Hungary’s foreign minister Péter Szijjártó travelled to Beijing in early September to attend China’s commemorations of the 80th anniversary of the end of World War II and held talks with Foreign Minister Wang Yi on deepening economic ties, positioning Hungary again as the EU capital most eager to cultivate Beijing. The visit coincided with China’s Victory Day military parade, a highly choreographed projection of power in which Xi Jinping was flanked by Russia’s Vladimir Putin and North Korea’s Kim Jong Un—an optic that underscored an emerging axis of revisionist states and drew a largely Western boycott.
While Slovakia’s Prime Minister Robert Fico and Serbia’s President Aleksandar Vučić were among the few European leaders on the rostrum, Szijjártó represented Budapest at the event and publicly cast Hungary as a “bridge” between East and West. For Brussels, the problem is that the bridge looks increasingly one-way. The European Union’s policy toward China since 2023 has been “de-risking,” not decoupling: tightening scrutiny of sensitive technologies, mapping dependencies, and using trade defenses while still seeking cooperation where interests align. That framework now includes countervailing duties on Chinese electric vehicles and a China-initiated WTO dispute (DS630) challenging those measures. When a senior EU official appears at a parade framed by Putin and Kim, the symbolism cuts directly against the Union’s attempt to maintain leverage through unity and measured pressure, and risks advertising a loophole Beijing can use to divide member states. The economics are not risk-free either. Hungary has become the single largest European destination for Chinese FDI—31% of the European total in 2024, driven by capital-intensive EV and battery projects—giving Budapest short-term wins but concentrating exposure to a single political and industrial ecosystem.
That exposure is already colliding with on-the-ground realities: the CATL battery megaproject in Debrecen has faced court setbacks and persistent environmental protest over water, waste and local impact, and BYD’s flagship EV plant timeline in Szeged has been clouded by reports of delays even as officials issue reassurances. Such turbulence is normal in big industrial bets, but when a third of China’s Europe-bound investment funnels into one country, each hiccup becomes a macro risk—and an obvious lever for political pressure.

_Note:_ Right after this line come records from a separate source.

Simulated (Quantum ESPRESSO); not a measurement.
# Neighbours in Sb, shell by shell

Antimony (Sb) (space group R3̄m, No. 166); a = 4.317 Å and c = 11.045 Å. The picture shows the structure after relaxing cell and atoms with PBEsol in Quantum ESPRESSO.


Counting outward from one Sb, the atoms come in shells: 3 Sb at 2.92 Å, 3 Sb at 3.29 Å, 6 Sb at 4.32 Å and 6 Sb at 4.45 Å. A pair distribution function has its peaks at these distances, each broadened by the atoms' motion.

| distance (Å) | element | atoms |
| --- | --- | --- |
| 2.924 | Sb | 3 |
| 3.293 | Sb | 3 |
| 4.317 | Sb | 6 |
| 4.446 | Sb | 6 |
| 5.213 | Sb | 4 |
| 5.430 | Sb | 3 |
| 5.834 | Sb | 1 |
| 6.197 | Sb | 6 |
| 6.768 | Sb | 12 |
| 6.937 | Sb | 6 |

Strategically, the optics are worse than the deal-making. The parade was designed to signal a world in which authoritarian powers make common cause; most Western representatives stayed away precisely to avoid legitimizing that message. For an EU and NATO member that benefits from European market access, cohesion funds, and collective security, the photo-op value in Beijing is outweighed by the reputational cost in Brussels and allied capitals, where Hungary’s presence is read as daylight between Budapest and a common European line. That daylight could matter in future intra-EU horse-trading—from trade defenses and subsidy control to Ukraine policy—and it could reduce the Union’s willingness to go to bat for Hungary when hard choices arise over tariffs, state-aid exemptions, or rule-of-law conditionality. In pure realpolitik terms, Szijjártó’s trip may help land another tranche of factories and headline MOUs; in grand-strategy terms, it deepens asymmetry with China, weakens EU bargaining power by signalling disunity, and ties Hungary’s economic fortunes closer to a supply chain and security architecture that the rest of Europe is actively trying to hedge against. That is why, even judged pragmatically, it was not a particularly good decision.